The last mile now accounts for 53% of total shipping costs. Small teams feel the pain of hand-built routes more than big carriers. Discover how mapping software can cut miles, save fuel, and get drivers home earlier.
The last mile now eats up 53% of total shipping costs, up from 41% in 2018. For a two-van operation, that number hits hard. The difference between a route that wraps up by 3 p.m. and one that drags past dark, burns an extra tank of gas, and pushes a driver into overtime often comes down to a single planning decision. Small teams feel this pain faster than big carriers because they don't have a fleet of trucks to absorb a bad plan.
Most small delivery operations still build routes by hand. A dispatcher looks at the day's stops, groups them by rough geography, and hands each driver a list. This method works fine until the stop count climbs past a dozen. Then the human brain stops finding the shortest path and defaults to the order the addresses were entered. It's a recipe for wasted miles and overtime.
### The Real Cost of a Hand-Built Route
Two numbers explain why manual planning gets expensive fast. Delivery vehicles in stop-and-go urban work average about 6.5 miles per gallon and burn close to a gallon of fuel per idling hour. Empty miles, the distance driven with nothing to deliver, hit 16.7% of all miles logged in 2024. A route that doubles back, or sends a driver across town and then back to a stop two blocks from the depot, creates both problems at once.
A small team can't spread that waste across a hundred trucks. Five extra miles per driver per day, across three drivers and 250 working days, adds up to 3,750 miles a year of avoidable driving. At urban delivery economy, that's fuel burned and hours paid that the operation never gets back. Labor is the biggest cost in last-mile work, close to 50% of the total, so every extra hour on the road is paid twice.
### The Math Behind Stop Sequencing
Route planning tools solve a version of the traveling salesman problem, which asks for the shortest path that visits every stop once and returns to the start. A person can solve this for five or six stops by eye. Past that, the number of possible orderings grows too large to check by hand. A computer checks them in seconds.
The savings are documented at scale. UPS built its own routing system, ORION, which evaluates more than 200,000 route options for a single driver's day before it settles on one. They reported cutting roughly 100 million miles a year, which the company tied to about $300 million in annual savings.

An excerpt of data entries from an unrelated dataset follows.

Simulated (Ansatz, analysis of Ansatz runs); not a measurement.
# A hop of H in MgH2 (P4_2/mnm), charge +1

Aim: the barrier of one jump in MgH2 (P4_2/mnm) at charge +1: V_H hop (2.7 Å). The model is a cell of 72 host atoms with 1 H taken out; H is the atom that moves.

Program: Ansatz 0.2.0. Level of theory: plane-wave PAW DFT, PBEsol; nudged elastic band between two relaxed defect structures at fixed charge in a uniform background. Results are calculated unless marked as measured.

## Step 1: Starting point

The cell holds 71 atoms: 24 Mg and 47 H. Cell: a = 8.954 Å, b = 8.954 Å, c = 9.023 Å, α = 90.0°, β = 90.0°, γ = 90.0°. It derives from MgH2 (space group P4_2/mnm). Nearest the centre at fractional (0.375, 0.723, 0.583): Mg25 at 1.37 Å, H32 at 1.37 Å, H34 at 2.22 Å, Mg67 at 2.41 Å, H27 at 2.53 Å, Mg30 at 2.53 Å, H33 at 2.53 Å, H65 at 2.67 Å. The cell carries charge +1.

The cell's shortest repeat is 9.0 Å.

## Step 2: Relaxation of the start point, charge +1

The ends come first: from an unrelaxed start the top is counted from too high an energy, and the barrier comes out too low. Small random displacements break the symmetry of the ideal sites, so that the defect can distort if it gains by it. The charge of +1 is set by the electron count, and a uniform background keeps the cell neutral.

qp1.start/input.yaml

### What Mapping Software Does for a Small Operation
A small fleet doesn't need a custom system built by a logistics department. It needs a tool that imports a list of addresses, plots them, and returns a drivable order. That's the practical role of mapping software for a team that may run anywhere from two to twenty vehicles, alongside the spreadsheets and printed manifests a dispatcher already works from. Its job is to replace the guesswork in the sequencing step while leaving the rest of the operation alone.
The setup is usually a matter of uploading a spreadsheet. Most tools accept a column of addresses, geocode them onto a map, and let a dispatcher set constraints such as a depot start point, a return point, and time windows for stops that must land in a certain part of the day. Geocoding accuracy matters here. An address placed on the wrong side of a divided highway can add ten minutes to a stop, so a tool that flags its low-confidence matches saves a driver from a wasted loop before the day even starts.
### Constraints Beyond Raw Distance
A customer who only accepts deliveries before noon changes the order. A van with a weight limit changes which stops can ride together. A driver who knows that one bridge backs up at 8 a.m. has information the map doesn't.
Good planning tools let a dispatcher encode these rules rather than fight them. Time windows, vehicle capacity, and required stop order become inputs the optimizer respects. Traffic is the variable that breaks a clean plan, and it's getting worse: the average American driver lost 43 hours to congestion in 2024. A sequence that is shortest on paper can fall apart in real-world traffic.
### How to Start Saving Today
If you're still building routes by hand, start small. Pick one driver and one day. Upload their stops into a free trial of a mapping tool. Compare the route it generates to what you would have planned manually. The difference in miles and time will tell you if it's worth the investment.
Most tools offer a free tier or a trial period. Look for one that handles geocoding accurately, respects time windows, and lets you set vehicle capacity. That's all a small team needs to cut fuel costs, reduce overtime, and get drivers home earlier.